BEIJING – Rafael Nadal won the Olympic men's singles gold medal Sunday, overcoming two set points in the second set and holding every service game to beat Fernando Gonzalez of Chile 6-3, 7-6 (2), 6-3.
The gold medal was the first ever for Spain in Olympic tennis.
Nadal was already assured of taking over the No. 1 ranking Monday for the first time, ending Roger Federer's reign after 4 1/2 years. Nadal has won 38 of his past 39 matches, including victories over Federer in the finals at the French Open and Wimbledon.
Elena Dementieva earned the gold in women's singles, taking advantage of 17 double-faults by fellow Russian Dinara Safina to win 3-6, 7-5, 6-3.
In women's doubles, Venus and Serena Williams of the United States won the gold, beating Anabel Medina Garrigues and Virginia Ruano Pascual of Spain 6-2, 6-0. The sisters celebrated with shrieks, then shared a hug.
Men's singles has traditionally been an upset-filled event at the Olympics, and Nadal is the first player ranked in the top five to win the gold.

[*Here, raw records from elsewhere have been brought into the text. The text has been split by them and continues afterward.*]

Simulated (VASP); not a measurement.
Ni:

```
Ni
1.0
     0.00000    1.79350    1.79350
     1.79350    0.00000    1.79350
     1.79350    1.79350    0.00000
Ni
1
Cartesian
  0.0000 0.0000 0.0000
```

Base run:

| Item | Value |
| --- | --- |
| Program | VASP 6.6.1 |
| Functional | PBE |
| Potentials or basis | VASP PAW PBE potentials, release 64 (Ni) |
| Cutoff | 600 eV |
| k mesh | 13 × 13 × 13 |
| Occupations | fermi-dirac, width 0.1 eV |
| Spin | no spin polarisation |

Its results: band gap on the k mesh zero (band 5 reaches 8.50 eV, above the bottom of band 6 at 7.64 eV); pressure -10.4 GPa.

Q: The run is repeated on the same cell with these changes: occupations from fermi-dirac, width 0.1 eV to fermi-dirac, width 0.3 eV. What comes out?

He took charge against Gonzalez from the start, breaking serve in the second game. Nadal didn't face any break points until the 12th game of the second set, when he was down 5-6, 15-40.
Gonzalez failed to convert the set points, pushing a volley wide and putting a forehand in the net. The Chilean made five unforced errors in the tiebreaker to give Nadal a commanding lead.
Nadal ripped a backhand passing shot to break at love for a 3-1 lead in the final set, and erased two more break points to hold for 5-2.
He needed four match points to close out the victory, ripping one last forehand that Gonzalez barely could reach. Nadal collapsed to his back in jubilation.
The No. 5-seeded Dementieva closed out her victory with a forehand winner, then fell to her knees before walking to net for a congratulatory hug from Safina. Dementieva, who won the silver medal at Sydney in 2000, snapped Safina's 15-match winning streak.
"I never expected a medal — gold, silver or bronze," said Dementieva, 26. "It's unbelievable. For me this is the best moment in my career. I'll never forget it."
Dementieva has been plagued for much of her career by a shaky serve, but it was a frustrated Safina who struggled to put the ball in play. After double-faults she flung her racket, banged it against the concrete and smacked a ball into the stands, but the tantrums failed to help.
Russia swept the medals in women's singles when Vera Zvonareva beat Li Na of China 6-0, 7-5 to win the bronze. That victory made Russia the first nation to win all three medals in one tennis event since Great Britain did so in the 1908 women's singles.
Tennis was not a medal sport between 1924 and 1988.
The Williams sisters improved their lifetime Olympic doubles record to 10-0. They won the doubles gold at Sydney but didn't play in Athens four years ago because Serena was hurt.
"It does mean more for me to win it with Serena, to share this kind of moment with your sister," Venus said. "I mean, we are practically joined at the hip."
Yan Zi and Zheng Jie of China beat Ukraine's Alona and Kateryna Bondarenko for the bronze, 6-2, 6-2.
The women's singles final began with only about a thousand spectators in the 10,000-seat stadium, but it was mostly full by the end 2 1/2 hours later.
Safina said she felt the toll of playing nine matches — three in doubles — in the past week.
"I was not the freshest today physically," she said. "To serve, you have to push yourself up, to jump up. And when the legs are a little bit slow, it just doesn't go."
In the final set, Safina broke her racket when she double-faulted three times to lose serve and fall behind 3-1. She served with a chance to reach for 4-all but committed four unforced errors and her final two double-faults.
Dementieva then served out the victory to complete the best week of her career. She beat eight-time Grand Slam champion Serena Williams in the quarterfinals.